LABOR DISPUTE Ohio Turnpike workers issue strike notice
The contract for 704 toll takers and 293 maintenance workers expired Dec. 31.
CLEVELAND (AP) -- Ohio Turnpike workers issued a strike notice Tuesday, six weeks after a seven-day walkout by Pennsylvania Turnpike workers failed to disrupt toll collections.
It would be the first strike since the Ohio Turnpike opened in 1955.
The Ohio Turnpike Commission has authorized the use of flat toll rates if workers strike. It's a plan that the Pennsylvania Turnpike Commission used with success while its workers were on strike during the busy Thanksgiving holiday.
Labor analysts say Ohio Turnpike employees should take note of what happened to workers in Pennsylvania.
"They went on strike and they weren't missed, and that's not the type of situation you want to happen," said Gary Chaison, professor of industrial relations at Clark University in Worcester, Mass.
Ohio Turnpike workers could go on strike Jan. 21 at the earliest after giving a 10-day strike notice Tuesday, said Gary Tiboni, president of Teamsters Local 436.
"We've played our card now it's up to them," Tiboni said.
If workers strike, the price to drive on the state's only toll road would be $1 for a car, $5 for a bus or small truck and $10 for a larger commercial vehicle. Distance traveled would not matter.
"We're prepared to operate and keep the turnpike open for our customers if it's necessary," said Gary Suhadolnik, Ohio Turnpike director.
After 1,800 Pennsylvania Turnpike employees went on strike Nov. 24, drivers paid flat fees of $2 for cars and $15 for commercial vehicles.
The Pennsylvania Turnpike commission, which increased tolls in August, collected slightly more during the strike than the old tolls would have produced and an estimated $2.2 million less than the new tolls.
The turnpike has gone back to charging by distance but will consider using a flat fee long term because it allowed traffic to flow more efficiently.
The Pennsylvania Turnpike Commission has not released the terms of its workers' new contract. Two Teamsters locals representing the workers did not return calls seeking comment.
"I think the way the turnpike authority handled the strike, it certainly got the parties to the bargaining table more quickly," said Youngstown State University professor John Russo, co-director of the university's Center for Working Class Studies. "What's the use of the strike if the turnpike is pretty much going to be operating as it always was?"
Tiboni said he's not concerned with what happened in Pennsylvania.
"I just know what we're prepared to do at this point," he said.
The three-year contract for 704 Ohio toll takers and 293 maintenance workers expired Dec. 31, but workers agreed to extend it to Jan. 17.

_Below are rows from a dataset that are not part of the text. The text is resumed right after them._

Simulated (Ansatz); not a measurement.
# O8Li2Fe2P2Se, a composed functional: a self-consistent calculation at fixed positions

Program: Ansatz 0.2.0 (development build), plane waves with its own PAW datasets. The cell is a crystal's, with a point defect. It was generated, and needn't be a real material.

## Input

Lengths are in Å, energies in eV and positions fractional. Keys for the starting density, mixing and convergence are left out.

A key issue in contract talks involves the commission's request that workers pick up a portion of their health care costs. Workers currently do not pay any of the cost.
The turnpike commission approved a fact finder's report that recommended workers pay $66 a month for a family plan, less than what management pays at $99 a month. The union rejected the report Tuesday.
The union is asking for a 5 percent wage increase, vs. 1 percent the commission has offered. The fact finder recommended 3.5 percent the first year and 3 percent in the second and third years of the contract.